Henrik Ibsen, A Doll's House  

Page 17

4. Child Labour – How Industrialism Affects The Children

Child labour was an important issue at the time of industrialism. Reason for this was that many parents did not earn enough money to make ends meet, and so the children often had to earn in addition, so that the families could afford food and accomodation. And as  industrialization was taking place at an overwhelming speed and several branches of the industry were more or less exploding, there was a constant lack of workforce and so many factory owners greeted any kind of worker, even children, with open arms to keep their enterprises expanding. The children, however, were often very young, the work was difficult and the wages were low, this often resulted in physical and mental damage and it was no longer possible for the children to develop freely.

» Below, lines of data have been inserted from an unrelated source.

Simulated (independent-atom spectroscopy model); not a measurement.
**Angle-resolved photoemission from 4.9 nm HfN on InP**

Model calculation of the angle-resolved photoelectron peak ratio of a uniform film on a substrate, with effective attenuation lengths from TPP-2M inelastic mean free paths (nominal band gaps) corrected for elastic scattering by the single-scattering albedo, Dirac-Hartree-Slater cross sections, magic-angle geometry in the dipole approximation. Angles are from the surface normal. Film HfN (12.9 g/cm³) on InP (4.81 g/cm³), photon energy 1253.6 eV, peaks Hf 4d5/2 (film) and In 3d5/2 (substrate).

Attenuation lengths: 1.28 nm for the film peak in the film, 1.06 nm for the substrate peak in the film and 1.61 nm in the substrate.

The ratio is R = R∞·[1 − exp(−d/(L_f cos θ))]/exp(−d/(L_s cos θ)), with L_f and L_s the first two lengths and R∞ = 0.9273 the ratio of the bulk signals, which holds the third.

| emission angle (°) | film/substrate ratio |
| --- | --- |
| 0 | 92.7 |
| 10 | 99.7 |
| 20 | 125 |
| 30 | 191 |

Dickens draws attention to child labour in his book with the example of David Copperfield. After the death of his mother, his father-in-law sees no longer any reason for sending him to school, and as he wants to get rid of him anyway, he sends him to work in his own warehouse called “Murdstone and Grinby”. Here we find another reason for sending children to work:  to get rid of them and have them out of one’s way. Dickens very clearly expresses his attitude towards child labour, when young David says: “How can I so easily be thrown away at such an age.”[13] This is an unambiguous statement against child labour and explains how useless and sensless it is to send young children to work, a mere waste of human beings.